Something interesting happened this year in the annual FDMC Pricing Survey. After more than two decades of reporting on pricing in custom woodworking, quite frankly I was getting tired of telling the same old story: Prices vary widely largely due to mistakes in estimating, lazy pricing habits, and differences in production techniques mostly not recognized or valued by customers.
That story was told in survey results that showed high prices ranging up to six times higher than low bids for the same project, even with all bidders working from identical information. Figures for materials, construction hours, installation times, and finishing all varied widely even though the shops reporting were all highly experienced with track records going back 10 to 30 years or more.
But this year was different. I was surprised and shocked when a couple of early bids came in for one project within about $500 on a $40,000 kitchen. Then, as more bids came in, the trend continued. Prices were tightening up for 2022 and staying much more closely competitive. What was even better was some of the breakout numbers such as for materials and construction hours were also a lot closer together.
Before we pat ourselves on the back and congratulate everyone for better pricing skills, we need to analyze what really happened this year. For one thing, as always, the sample is too small to draw broad conclusions on a scientific basis. And this year we limited the survey to just three mainstream kitchens.
There are just too many variables at play, and I wouldn’t be surprised to see pricing go crazy again next year. Inflation is running rampant, and the challenges of supply chain disruptions and workforce issues continue to plague the industry, affecting efficiencies, productivity, delivery schedules, and pricing.
Custom shops have not learned overnight how to better calculate their overhead, estimate their labor, and routinely meet their promised production schedule. Those things will likely remain challenges in perpetuity. Over the last two dozen years, the Pricing Survey has put a spotlight on those problems and the reality of how things get priced in this industry. Too often, complex work is priced with little more than a tape measure and a guesstimate, with little heed paid to complex variables that mean the difference between profit and loss.
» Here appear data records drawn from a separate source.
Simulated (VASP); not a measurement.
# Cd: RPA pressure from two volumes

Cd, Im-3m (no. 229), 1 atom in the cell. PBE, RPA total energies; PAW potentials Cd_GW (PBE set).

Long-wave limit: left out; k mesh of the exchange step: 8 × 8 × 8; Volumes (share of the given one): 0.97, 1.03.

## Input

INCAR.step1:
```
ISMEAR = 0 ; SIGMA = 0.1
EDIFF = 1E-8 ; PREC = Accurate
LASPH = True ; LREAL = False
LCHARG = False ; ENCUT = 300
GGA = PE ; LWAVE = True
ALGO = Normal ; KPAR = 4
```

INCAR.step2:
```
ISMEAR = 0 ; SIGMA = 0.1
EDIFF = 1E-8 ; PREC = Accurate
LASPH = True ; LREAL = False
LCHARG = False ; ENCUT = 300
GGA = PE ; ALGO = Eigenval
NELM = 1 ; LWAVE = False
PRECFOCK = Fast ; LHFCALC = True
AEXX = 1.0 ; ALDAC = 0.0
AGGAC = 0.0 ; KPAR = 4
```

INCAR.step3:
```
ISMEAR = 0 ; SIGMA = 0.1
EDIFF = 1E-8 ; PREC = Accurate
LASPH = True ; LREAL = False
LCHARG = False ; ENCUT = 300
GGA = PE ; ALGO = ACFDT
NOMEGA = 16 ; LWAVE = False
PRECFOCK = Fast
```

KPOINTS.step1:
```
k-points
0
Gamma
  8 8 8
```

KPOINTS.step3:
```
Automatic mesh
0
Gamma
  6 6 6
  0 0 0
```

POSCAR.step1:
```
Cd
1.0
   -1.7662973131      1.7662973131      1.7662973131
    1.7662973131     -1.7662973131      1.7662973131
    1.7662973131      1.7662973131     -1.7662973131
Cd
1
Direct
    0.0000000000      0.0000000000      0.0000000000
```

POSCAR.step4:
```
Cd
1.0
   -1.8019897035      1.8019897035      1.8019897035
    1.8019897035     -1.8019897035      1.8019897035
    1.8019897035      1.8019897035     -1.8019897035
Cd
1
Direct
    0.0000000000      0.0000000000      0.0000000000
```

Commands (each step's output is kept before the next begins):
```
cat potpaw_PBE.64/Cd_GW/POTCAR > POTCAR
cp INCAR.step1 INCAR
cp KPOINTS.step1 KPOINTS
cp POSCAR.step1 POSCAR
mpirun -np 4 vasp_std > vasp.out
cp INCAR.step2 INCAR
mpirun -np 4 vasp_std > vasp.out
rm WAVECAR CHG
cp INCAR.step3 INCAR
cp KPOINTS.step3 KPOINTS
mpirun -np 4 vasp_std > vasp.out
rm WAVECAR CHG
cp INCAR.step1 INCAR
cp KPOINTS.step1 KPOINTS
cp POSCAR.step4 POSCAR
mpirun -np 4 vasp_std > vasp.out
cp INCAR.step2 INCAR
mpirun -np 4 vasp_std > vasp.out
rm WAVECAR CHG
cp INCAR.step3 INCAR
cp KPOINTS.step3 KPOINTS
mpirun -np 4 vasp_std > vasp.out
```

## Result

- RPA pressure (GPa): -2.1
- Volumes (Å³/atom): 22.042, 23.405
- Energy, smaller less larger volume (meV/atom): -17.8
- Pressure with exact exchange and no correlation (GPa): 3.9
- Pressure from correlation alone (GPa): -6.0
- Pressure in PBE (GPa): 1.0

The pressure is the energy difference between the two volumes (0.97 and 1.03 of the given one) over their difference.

Still, it is heartening to see some progress. At talks around the country, I come face to face with people trying to make sense of their pricing and relying on the Pricing Survey as a tool in that effort. They deal with the realities and challenges of pricing on a daily basis and know too well there is no silver bullet to solve all of their problems. But there does seem to be an increasing awareness that the complex challenge of accurately pricing work requires complex solutions, and the rewards are worth the effort.